Evaluate Your Team’s ML Maturity

Words By Siddharth Mehta

April 12, 2023

Machine Learning Models are adding tremendous value to businesses in different sectors. For example, Zappos is able to save millions of dollars a year because of Machine Learning. Their machine learning model predicts a user’s correct shoe size based upon their previous purchases, this caused a 10% reduction in the number of returned shoes which allowed for significant cost savings for Zappos.

There are many ML teams like the one at Zappos whose goal is to eventually deploy a model in production. To support production grade ML models however requires great coordination at the team or organization level involving stakeholders with varying skill sets. Unlike software deployments , Machine Learning Model deployments in Production are rarely “set and forget”. They need to be continuously monitored and when they start to under-perform or cause issues, teams have to be alerted so they can start debugging and root cause the issue and this might even involve re-training the models..

At Comet we interact with organizations that come in with varying levels of ML maturity. As a result we see some common traits of high performing production focused machine learning teams. These teams often exhibit high levels of maturity in areas around model reproducibility, debugging, visibility, and monitoring.

Reproducibility

Models in production are often stored as a simple file. These files store the weights and architecture of the model, but have almost zero information about the backstory or lineage of a model. When evaluating your organization’s ability to reproduce a model, ask the following questions

What was the training code used for training this model?
What specific configuration of hyper-parameters were chosen to train this model?
What version of the data was used to train this model?
How long did it take to train the model?
What were the results of the training run for this model?

By storing all the information needed to re-produce models in a central location, Mature Machine Learning Teams are quickly able to see the entire training lineage of a model, regardless of when and who trained a model. Tracking all the information needed to reproduce a model sets the stage for debugging models.

Debugging

Model Training in an iterative process. Machine Learning Teams are trying out various strategies to improve model performance: different algorithms, model architectures, hyper-parameters, and data augmentation techniques. Teams need to be aware if these strategies are working or not. Since Mature Machine Learning teams are already tracking all the information needed to reproduce a model, they can very easily answer the question of “How does my current training run compare to previous training runs”?

The Debugging Model workflow also extends to the data side of machine learning training. Metrics like loss and accuracy are great for quantifying model performance at a high level. But Mature ML teams also need to know on which specific data samples the model underperforms on. By understanding model failures at the sample level, teams can brainstorm workarounds for when models encounter similar data in production.

Visibility

The Model Training Process is dispersed around a multitude of systems. Data lives on the cloud. The cloud needs to talk to a server which has an army of GPUs for model training. Results are rendered on local laptops for team members. It’s difficult for teams to answer ““who has tried what” for a particular project.

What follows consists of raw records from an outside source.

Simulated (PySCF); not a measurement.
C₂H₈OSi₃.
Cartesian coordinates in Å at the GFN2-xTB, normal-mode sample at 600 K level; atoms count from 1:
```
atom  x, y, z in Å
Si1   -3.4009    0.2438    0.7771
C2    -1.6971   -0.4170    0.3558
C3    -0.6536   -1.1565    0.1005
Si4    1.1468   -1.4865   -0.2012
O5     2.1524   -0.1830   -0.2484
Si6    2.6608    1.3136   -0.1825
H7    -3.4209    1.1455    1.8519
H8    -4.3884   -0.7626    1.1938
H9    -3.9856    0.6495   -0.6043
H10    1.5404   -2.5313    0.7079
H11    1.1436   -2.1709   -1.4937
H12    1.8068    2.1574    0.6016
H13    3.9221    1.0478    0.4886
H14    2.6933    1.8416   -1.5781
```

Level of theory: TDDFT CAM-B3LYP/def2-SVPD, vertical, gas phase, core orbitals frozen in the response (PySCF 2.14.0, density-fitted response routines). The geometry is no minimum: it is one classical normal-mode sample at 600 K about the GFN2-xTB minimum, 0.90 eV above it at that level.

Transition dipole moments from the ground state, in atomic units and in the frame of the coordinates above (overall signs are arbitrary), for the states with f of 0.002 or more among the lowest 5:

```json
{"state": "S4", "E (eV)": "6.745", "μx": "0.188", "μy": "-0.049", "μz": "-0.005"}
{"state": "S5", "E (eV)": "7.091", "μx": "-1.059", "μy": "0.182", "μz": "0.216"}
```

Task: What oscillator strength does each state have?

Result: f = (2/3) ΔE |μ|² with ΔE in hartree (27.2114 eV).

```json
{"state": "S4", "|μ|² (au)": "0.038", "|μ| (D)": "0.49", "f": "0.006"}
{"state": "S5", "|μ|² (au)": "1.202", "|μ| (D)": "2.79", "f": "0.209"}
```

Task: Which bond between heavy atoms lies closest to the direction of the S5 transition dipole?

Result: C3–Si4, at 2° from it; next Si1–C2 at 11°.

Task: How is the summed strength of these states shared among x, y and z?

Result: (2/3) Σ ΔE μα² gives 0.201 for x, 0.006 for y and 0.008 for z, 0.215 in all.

ML teams who are mature in the areas of Reproducibility and Debugging are able to make the Model Training Process transparent and communal. Teams are able to work more efficiently as they aren’t duplicating training runs and are able to communicate results easily. Stakeholders such as engineering managers and project managers can also have insight as to how much the team is spending on training. Compute Resources are not cheap so it’s important to know if teams are going above budget that model performance is improving.

Monitoring

ML Systems in production are dynamic. It’s quite possible that a model in production starts underperforming. This is termed as “model drift” and can happen for a variety reasons. Mature Machine Learning teams are able to detect model drift by monitoring

Model Output
Model Output Data Drift
Input Data Drift
Input Data Drift By Feature
Drift Within Subsets of Data
Distribution
Missing Values

A Model that is “drifting” in production can have huge consequences and therefore ML Teams must be alerted as soon as possible when incidents like this occur. Mature ML teams are able to quickly hot-fix an updated model into production since they have all the information needed to reproduce and therefore re-train the original model.

Bridging The Gap

It’s quite possible for organizations to be mature in some areas like reproducibility and debugging, but be novices in terms of model visibility and monitoring. So what’s the best and quickest way for ML teams to elevate their ML maturity across the board? Try out a MLOps tool that specializes in all the above in Comet.

Reproducing Models

Comet logs everything you need to reproduce a model such as code, hyperparameters, dataset version. Be-able to reproduce a model training run even if you didn’t commit it to git.

reproducing models with ml maturity

Debugging Models

Create a customizable dashboard to view your model’s performance and compare it to previous runs. Also use Comet to figure out where in your data a model is failing and be able understand why model runs are behaving differently. debugging models with ml maturity

Model Visibility

Comet is the de-facto communication method for many ML teams. Team uses Comet’s dashboards and reports to showcase the current state of a modeling task to a variety of stakeholders. The Model Registry is where production-ready models are stored. The Registry allows for comprehensive Model Governance: see who downloads what version of a model and create a formal approval process from moving a model from “staging” to “production”
comet model registry

Model Monitoring

Comet monitors models in production to make sure they are behaving as expected. The platform can detect accuracy drift, missing values, and data drift at the feature level. When a model in production does fail, users can go back to the Model Registry and to see how a production model was trained and start to strategize the re-training process.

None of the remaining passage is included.